1 Limit the use of Domain Admins and other Privileged Groups
Members of Domain Admins and other privileged groups are very powerful. They can have access to the entire domain, all systems, all data, computers, laptops, and so on.
It is recommended to have no day to day user accounts in the Domain Admins group, the only exception is the default Domain Administrator account.
2 Use at least two Accounts
You should use a regular account with no administrator rights for day-to-day tasks like checking email, browsing the internet and so on. Use a secondary account when you need to perform admin tasks. Use the least privilege model, give permissions to only what is needed.
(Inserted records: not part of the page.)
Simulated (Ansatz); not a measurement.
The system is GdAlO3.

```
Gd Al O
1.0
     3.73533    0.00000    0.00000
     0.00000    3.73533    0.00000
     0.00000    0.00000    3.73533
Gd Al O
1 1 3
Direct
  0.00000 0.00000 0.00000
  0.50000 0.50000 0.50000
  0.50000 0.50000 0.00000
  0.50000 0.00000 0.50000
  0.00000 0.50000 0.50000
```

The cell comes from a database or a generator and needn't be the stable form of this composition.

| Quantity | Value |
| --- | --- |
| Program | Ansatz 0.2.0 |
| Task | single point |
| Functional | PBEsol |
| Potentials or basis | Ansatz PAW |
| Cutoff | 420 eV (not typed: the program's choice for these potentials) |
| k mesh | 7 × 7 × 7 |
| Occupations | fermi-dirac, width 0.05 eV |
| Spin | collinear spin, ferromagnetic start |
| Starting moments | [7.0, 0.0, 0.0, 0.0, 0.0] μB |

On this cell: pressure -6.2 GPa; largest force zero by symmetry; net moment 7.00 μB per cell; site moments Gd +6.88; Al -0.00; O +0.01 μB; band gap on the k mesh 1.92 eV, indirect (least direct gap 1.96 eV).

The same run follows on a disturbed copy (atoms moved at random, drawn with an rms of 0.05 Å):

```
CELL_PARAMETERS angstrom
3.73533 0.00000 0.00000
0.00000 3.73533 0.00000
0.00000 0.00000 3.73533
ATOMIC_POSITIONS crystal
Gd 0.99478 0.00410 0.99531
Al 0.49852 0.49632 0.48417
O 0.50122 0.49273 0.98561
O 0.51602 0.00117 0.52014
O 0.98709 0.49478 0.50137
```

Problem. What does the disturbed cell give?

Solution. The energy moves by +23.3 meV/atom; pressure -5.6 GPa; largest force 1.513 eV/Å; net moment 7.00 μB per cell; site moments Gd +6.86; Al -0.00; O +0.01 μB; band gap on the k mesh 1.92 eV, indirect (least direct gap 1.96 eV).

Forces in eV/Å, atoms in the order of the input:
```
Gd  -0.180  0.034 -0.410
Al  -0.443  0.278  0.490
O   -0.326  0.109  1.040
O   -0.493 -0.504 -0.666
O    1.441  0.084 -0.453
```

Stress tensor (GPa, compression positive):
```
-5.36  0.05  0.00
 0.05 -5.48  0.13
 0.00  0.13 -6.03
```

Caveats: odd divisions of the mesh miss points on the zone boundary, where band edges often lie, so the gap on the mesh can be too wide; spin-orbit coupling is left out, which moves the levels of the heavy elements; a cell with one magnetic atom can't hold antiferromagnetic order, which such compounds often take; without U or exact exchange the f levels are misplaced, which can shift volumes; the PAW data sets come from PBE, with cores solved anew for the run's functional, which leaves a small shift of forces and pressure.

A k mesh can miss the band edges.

3 Secure the Domain Administrator Account
The built-in administrator account should only be used for domain setup and recovery. Set a 20+ character password on it and lock the password in a vault. No one should know the password or be using this account
4 Disable Local Administrator Account
Disable the local administrator account on all computers and use your individual domain account instead. The local admin is a well-known account that attackers will try to compromise and often has the same password on every computer. See #5 if this is not possible.
5 Use LAPS (Local Administrator Password Solution)
If you are unable to disable the local administrator account, then use Microsoft LAPS. This will set a random unique password on all computers. The password is stored in Active Directory.
6 Use a Secure Workstation for administrator tasks
Use a dedicated secure workstation for performing administrative tasks. The secure admin workstation should not have internet access or be used for checking email. Login into this workstation with your admin account not your regular account.
7 Enable Audit Policy Settings
Use group policy to set an audit policy on all computers. Malicious activity often starts on end user devices, so it is important that auditing is enabled on all computers.
8 Monitor AD Events for Compromise
Monitor changes to privileged groups, spike in bad password attempts, account lockouts, use of administrator accounts and other abnormal behavior. Recommended Tool: Security Event Log Manager
9 Use Long Passwords
If your company policy allows it, set the minimum password length to 15 characters. This is often driven by various compliance requirements.
10 Use Descriptive Security Groups
Avoid naming security groups with random or meaningless names. It is not easy tracking down where or how groups are used and better naming conventions can help. Example, N-Drive-HR-RW.